Previously, H-2B workers only had a 10-day grace period. With the new rules, H-2B workers now have a 10-day grace period before their validity period begins, a 30-day grace period after the validity period expires, and a 60-day grace period if they are terminated or voluntarily leave their position.
U.S. employers planning to petition the U.S. Department of Labor (DOL) and U.S. Citizenship and Immigration Services (USCIS) for temporary hotel workers must show that their temporary need is based on a one-time occurrence, an intermittent need, a seasonal need, or a peakload need. Typically, as hotels regularly employ workers in the needed positions operate year-round, and have generally the same season on a year-to-year basis, the first three “needs” are difficult to prove.
This leaves the last category, peakload need. To establish a peakload need, a U.S. hotel must show that it regularly employs permanent workers to perform services at its hotel, that it needs to supplement its permanent staff on a temporary basis due to a seasonal or short-term demand, and that the temporary additions to staff will not become a part of the hotel’s regular operation. Our office has filed numerous hotel H-2B petitions for room attendants, stewards, servers, and cooks.
Generally, the maximum temporary period for an annual H-2B program is limited to no more than nine months. However, H-2B workers can stay in the U.S. for up to three years at a time. Once H-2B workers have been in the U.S. for three years, they must leave for at least 60 days (which is another of the new rule changes as the simple 60 days used to be the complex “interrupted stay” rule) before the H-2B “timer” is reset and they can re-enter the U.S. in H-2B status. In addition, it is important to note that while there is no limit to the number of applicants allowed per petition, each separate position needed on a temporary basis must have a separate H-2B petition.
Thus, if a hotel wishes to sponsor 20 room attendants, 10 cooks, and 10 stewards, it will need three different petitions. In addition, as evidence of a peakload need, hotels should expect to submit extensive documentation including historic occupancy and food and beverage revenues and projected occupancy and food and beverage forecasts and revenues during both peakload and non-peakload seasons well in advance of their projected H-2B start date for review and analysis to their immigration attorneys. Be aware that setting a specific minimum number of H-2B workers, but wishing to raise the number the next year, can be problematic and involves producing new evidence to support the requested increase.
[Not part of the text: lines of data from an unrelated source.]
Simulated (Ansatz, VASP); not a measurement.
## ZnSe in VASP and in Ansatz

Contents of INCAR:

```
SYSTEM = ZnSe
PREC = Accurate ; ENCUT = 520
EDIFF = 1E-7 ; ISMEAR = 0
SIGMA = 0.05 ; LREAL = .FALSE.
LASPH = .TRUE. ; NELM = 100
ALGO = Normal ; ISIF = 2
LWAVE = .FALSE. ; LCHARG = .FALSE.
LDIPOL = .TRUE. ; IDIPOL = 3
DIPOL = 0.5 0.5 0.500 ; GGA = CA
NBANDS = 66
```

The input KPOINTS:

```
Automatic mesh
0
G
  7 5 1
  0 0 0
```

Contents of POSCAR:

There are a number of steps involved in achieving H-2B status for foreign national workers. Perhaps the most important first steps are hiring an immigration law firm and an international recruitment agency in order to streamline the process. The immigration law firm will be able to advise on both the feasibility of an H-2B program at a specific hotel site, and when in the year to begin the process. As no two hotels are the same, the intricate timing of the H-2B program can be hard to determine, especially when the process must be started well ahead (at least several months) ahead of when the hotel would like H-2B workers to arrive on site to begin work.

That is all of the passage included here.